Chapter 5. Usage statistics

5.1. Usage statistics
5.1.1. Why are we doing this?
5.1.2. Opt-out
5.1.3. How to opt-out
5.1.4. What is sent?
5.1.5. How is the data sent
5.1.6. When is the data sent?
5.1.7. What will the data be used for?
5.1.8. Data protection policy
5.1.9. Feedback
5.1.10. Updates to policy
5.1.11. Accreditation

5.1. Usage statistics

OGSA-DAI contains statistics collection functionality. This sends statistics from your host to an OGSA-DAI server at test.ogsadai.org.uk. This functionality is enabled by default. This page outlines the information we collect, why we collect it and how to opt-out of the collection process.

5.1.1. Why are we doing this?

The OGSA-DAI project receives government funding and must demonstrate that the e-Science community is taking up and using OGSA-DAI and that OGSA-DAI is making a valuable contribution to projects world-wide.
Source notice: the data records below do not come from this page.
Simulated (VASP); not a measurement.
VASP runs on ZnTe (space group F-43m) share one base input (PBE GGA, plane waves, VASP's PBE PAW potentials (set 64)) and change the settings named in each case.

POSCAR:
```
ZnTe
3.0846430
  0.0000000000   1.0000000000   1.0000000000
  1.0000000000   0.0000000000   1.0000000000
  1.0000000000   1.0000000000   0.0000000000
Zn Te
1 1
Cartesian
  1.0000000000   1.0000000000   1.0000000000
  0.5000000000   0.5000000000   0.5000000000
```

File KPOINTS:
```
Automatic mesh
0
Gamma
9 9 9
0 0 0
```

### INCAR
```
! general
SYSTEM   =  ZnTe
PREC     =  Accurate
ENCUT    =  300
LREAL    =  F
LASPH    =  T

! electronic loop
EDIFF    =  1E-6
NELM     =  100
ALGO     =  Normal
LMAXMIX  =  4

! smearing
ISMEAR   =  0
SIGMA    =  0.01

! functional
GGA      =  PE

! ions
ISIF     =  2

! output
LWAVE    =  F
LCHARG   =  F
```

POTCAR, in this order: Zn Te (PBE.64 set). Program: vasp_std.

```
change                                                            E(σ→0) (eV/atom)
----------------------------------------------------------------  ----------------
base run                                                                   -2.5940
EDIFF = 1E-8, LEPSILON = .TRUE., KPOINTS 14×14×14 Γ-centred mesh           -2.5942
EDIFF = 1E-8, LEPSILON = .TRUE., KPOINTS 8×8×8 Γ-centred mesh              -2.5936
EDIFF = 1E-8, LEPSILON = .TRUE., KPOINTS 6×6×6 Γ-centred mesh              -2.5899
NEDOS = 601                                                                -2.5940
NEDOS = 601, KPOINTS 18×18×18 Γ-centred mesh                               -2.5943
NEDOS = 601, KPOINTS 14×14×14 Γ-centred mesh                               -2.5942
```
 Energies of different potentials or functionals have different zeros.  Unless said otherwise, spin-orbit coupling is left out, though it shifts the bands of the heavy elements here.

To this end, we have utilised support provided by the Globus Toolkit that will allow OGSA-DAI installations to send us generic usage statistics. This data is as generic as possible (see Section 5.1.4, “What is sent?”). By participating in this, you help our funders to justify continuing their support for the software on which you rely.

5.1.2. Opt-out

We are using opt-out rather than opt-in. The reason is that we need this data - it is a requirement for funding. We are sure our fellow users would be willing to help show that Grid Computing works and is in use. Realistically, however, we know that if it requires any additional effort to set up usage statistic reporting, it would drastically reduce the number of users that would actually report the data. To be effective, we need to require zero additional effort. By not opting out, and allowing these statistics to be reported back, you are explicitly supporting the further development of OGSA-DAI.

5.1.3. How to opt-out

If you must opt out of usage reporting, perform the steps described below.

5.1.3.1. How to opt-out - OGSA-DAI GT

  1. Edit the OGSA-DAI GT JNDI configuration file.
    • If you have not yet deployed OGSA-DAI then edit the file in:
      deploy/jndi-config.xml
      
    • If you have deployed OGSA-DAI GT onto Tomcat edit the file:
      TOMCAT/webapps/wsrf/WEB-INF/etc/dai/jndi-config.xml
      
    • If you have deployed OGSA-DAI GT onto Globus Toolkit standalone container edit the file:
      GT/etc/dai/jndi-config.xml
      
    • This assumes that the OGSA-DAI administrator used the default OGSA-DAI GAR name of dai.
  2. Comment out, or remove, the environment element of form:
    <environment name="ogsadai/misc/uk.org.ogsadai.USAGE_MONITOR_URL" 
                 value="test.ogsadai.org.uk:4810"
                 type="java.lang.String"/>
    
    Do not worry if the URL is not the one specified above - as long as it is the entry with name set equal to ogsadai/misc/uk.org.ogsadai.USAGE_MONITOR_URL.

5.1.4. What is sent?

The following information is sent:

  • Component identifier.
  • Usage data format identifier.
  • Time stamp.
  • Source IP address.
  • Source hostname (to differentiate between hosts with identical private IP addresses).
  • A list of the names of activities in OGSA-DAI workflows submitted to an OGSA-DAI server. Only the activity names are sent, not their content or arguments i.e. activity arguments such as database queries are not sent.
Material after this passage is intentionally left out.